NATO countries scrambled fighter jets early on Sunday, according to the Polish military, after a Ukrainian official said Moscow had launched its largest-scale air attack on the country in more than three years.
Poland’s Operational Command said its fighter jets, along with other NATO aircraft, were scrambled with ground-based air defenses and reconnaissance systems put on the “highest state of readiness” after Russia launched overnight attacks on Ukrainian soil.
Warsaw’s military said in a later statement NATO aircraft had finished operations after the “level of threat from missile strikes by Russian aviation on Ukrainian territory” reduced. No Russian missiles or drones entered Polish airspace, the command said.

An F-16 fighter jet takes part in the NATO Air Shielding exercise near the air base in Lask, central Poland on October 12, 2022.
An F-16 fighter jet takes part in the NATO Air Shielding exercise near the air base in Lask, central Poland on October 12, 2022.
RADOSLAW JOZWIAK/AFP via Getty Images
Ukrainian authorities said Russia had launched 477 drones and decoys, as well as 60 missiles of various types, at Ukraine overnight. The country’s air force said it had shot down 211 drones with another 225 straying before hitting their targets. Air defenses intercepted one of the short-range ballistic missiles, four of the Kalibr cruise missiles and 33 Kh-101 missiles, according to the military.

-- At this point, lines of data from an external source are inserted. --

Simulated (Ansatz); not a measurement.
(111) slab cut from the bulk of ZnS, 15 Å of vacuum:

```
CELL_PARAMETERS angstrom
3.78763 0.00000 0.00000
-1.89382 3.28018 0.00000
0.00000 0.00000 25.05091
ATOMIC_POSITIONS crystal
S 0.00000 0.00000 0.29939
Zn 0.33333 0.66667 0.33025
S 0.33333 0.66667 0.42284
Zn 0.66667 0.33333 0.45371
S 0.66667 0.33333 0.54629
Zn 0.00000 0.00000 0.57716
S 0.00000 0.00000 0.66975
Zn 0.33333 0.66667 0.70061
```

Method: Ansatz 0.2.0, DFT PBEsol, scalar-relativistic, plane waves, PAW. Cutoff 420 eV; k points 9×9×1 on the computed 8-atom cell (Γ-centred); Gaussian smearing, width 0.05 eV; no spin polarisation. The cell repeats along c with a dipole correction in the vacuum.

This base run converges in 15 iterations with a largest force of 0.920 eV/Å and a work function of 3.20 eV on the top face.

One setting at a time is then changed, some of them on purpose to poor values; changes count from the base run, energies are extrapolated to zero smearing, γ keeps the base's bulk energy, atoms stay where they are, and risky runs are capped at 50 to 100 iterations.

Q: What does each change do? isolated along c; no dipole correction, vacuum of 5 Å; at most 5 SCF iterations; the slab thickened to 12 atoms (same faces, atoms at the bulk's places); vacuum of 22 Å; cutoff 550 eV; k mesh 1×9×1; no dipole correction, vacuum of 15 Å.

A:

The attacks into Sunday were the largest airstrikes on Ukraine of more than three years of full-scale war in the country in terms of number of incoming threats, Colonel Yuriy Ignat, an official with Ukraine’s air force, confirmed to Newsweek.
Russian missile and drone attacks on Ukraine have occasionally spilled over into NATO nations like Poland and Romania, which border Ukraine.
NATO members are collectively obliged to respond to attacks on alliance nations with full force.
Drones and missiles entering NATO airspace have not been treated as attacks on the alliance so far, but Polish authorities have repeatedly scrambled aircraft because of Moscow’s aerial attacks on Ukraine.
British and Swedish aircraft arrived in Poland in early April to take up a several-month rotation of NATO air policing in the eastern European country.
Ukrainian authorities in the western Lviv and Volyn regions, bordering Poland, reported air alerts overnight into Sunday, but no casualties. Lviv Mayor Andriy Sadovyi said overnight “a massive attack on the western regions of Ukraine is underway,” targeting critical infrastructure.
Ukraine’s President, Volodymyr Zelensky, said a child had been injured in the central Ukrainian city of Smila, adding that Russia was “targeting everything that sustains life.” Ukraine’s state emergency service said five other people were injured in Smila, with a college and three other buildings damaged.
“They struck energy facilities, infrastructure, and residential areas,” Andriy Yermak, the head of Zelensky’s office, said in a post to social media.
Russia’s Defense Ministry said in a statement it had launched a “massive strike with high-precision long-range air, sea and land-based weapons,” including Kinzhal hypersonic missiles. Ukraine’s air force said Russia had fired 4 Kinzhal missiles from the airspace above its Tambov region, southeast of Moscow.
Moscow said it had targeted facilities propping up Ukraine’s military industry and the country’s oil refineries.
Ukrainian officials said an F-16 fighter jet pilot, named as Lieutenant Colonel Maksym Ustimenko, was killed while intercepting multiple targets. Zelensky said he had ordered a full investigation into Ustimenko’s death, adding: “I am grateful to everyone who is defending Ukraine.”
At least two other Ukrainian pilots have died operating F-16s since last summer.
Russia fired more than 114 missiles, over 1,270 drones and close to 1,100 glide bombs at Ukraine in the past week, Zelensky said.